Labeling pairs within the Pipeline: stocks belonging to more than one pair

I am trying to implement a strategy which involves finding stocks belonging to a certain group (for example stock pairs) given certain criteria (for example if 2 stocks are cointegrated they form a pair).
The computation is quite heavy because it has to compare many stocks (let's say around 2000).
I have no problem to implement it in a custom function. Indeed I tried to do this computation in a custom function but it times out (I think the functions cannot spend more than 50 s in their execution).
I then found out that Pipeline() can be used to execute heavy computations up to 10 minutes.

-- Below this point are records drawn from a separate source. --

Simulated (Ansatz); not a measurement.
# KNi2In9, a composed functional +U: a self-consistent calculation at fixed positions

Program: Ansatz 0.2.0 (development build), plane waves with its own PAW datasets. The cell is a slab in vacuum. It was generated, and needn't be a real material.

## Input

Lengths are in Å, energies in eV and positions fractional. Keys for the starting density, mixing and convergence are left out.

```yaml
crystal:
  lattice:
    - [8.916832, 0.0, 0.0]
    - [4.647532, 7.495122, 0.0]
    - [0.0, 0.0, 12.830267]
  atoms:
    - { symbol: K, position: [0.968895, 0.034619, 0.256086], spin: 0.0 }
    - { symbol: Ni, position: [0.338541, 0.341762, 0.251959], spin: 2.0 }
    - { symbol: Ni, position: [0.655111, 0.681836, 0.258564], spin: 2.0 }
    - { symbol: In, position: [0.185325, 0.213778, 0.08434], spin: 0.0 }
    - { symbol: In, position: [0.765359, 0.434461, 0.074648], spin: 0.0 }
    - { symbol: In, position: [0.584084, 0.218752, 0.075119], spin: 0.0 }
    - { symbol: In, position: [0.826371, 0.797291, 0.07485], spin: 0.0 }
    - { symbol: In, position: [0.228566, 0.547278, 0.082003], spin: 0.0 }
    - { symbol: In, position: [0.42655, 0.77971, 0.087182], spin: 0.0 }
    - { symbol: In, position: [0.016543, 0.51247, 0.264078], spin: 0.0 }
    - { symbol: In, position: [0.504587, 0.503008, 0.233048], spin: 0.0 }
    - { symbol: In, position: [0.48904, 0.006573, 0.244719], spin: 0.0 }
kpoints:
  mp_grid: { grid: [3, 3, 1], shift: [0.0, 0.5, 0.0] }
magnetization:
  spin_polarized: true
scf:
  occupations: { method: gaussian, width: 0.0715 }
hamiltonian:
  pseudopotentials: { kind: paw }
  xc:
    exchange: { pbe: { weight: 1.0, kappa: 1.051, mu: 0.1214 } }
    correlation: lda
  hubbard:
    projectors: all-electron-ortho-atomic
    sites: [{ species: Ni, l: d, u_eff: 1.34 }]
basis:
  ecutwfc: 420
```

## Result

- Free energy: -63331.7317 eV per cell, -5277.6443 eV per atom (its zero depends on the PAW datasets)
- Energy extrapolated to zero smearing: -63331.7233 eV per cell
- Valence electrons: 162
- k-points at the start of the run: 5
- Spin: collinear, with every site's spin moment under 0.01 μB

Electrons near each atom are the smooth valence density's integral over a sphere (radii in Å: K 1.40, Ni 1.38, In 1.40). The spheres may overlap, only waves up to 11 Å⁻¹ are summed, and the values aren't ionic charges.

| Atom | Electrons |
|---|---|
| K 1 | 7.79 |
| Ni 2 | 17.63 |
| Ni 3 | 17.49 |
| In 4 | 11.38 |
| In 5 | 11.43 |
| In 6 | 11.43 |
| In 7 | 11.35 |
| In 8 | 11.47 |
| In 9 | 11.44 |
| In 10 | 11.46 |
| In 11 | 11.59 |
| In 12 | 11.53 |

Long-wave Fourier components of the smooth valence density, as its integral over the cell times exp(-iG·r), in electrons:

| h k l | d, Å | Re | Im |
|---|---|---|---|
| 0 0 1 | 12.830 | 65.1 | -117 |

That is great, but I cannot find any way to implement the strategy within the Pipeline.
The Pipeline works in a way that each stock is labeled with a factor (for example a CustomFactor).
I was thinking that I might label each stock with an ID number, which refers to the pair it belongs to.
For example: if I label (StockA: 1, StockB: 30, StockC: 24, StockD: 30 ...) it means that (StockB, StockD) form a pair.
However it could happen that the same stock belongs to more than one pair. In this case I would need to add more labels for each stock, which I cannot do (a factor can only take a numerical value, not a list of values)...
For example: (StockA: 1, StockB: [30, 1], StockC: 24, StockD: 30 ...) means that StockB is in 2 different pairs: (StockB, StockD) and (StockA, StockB).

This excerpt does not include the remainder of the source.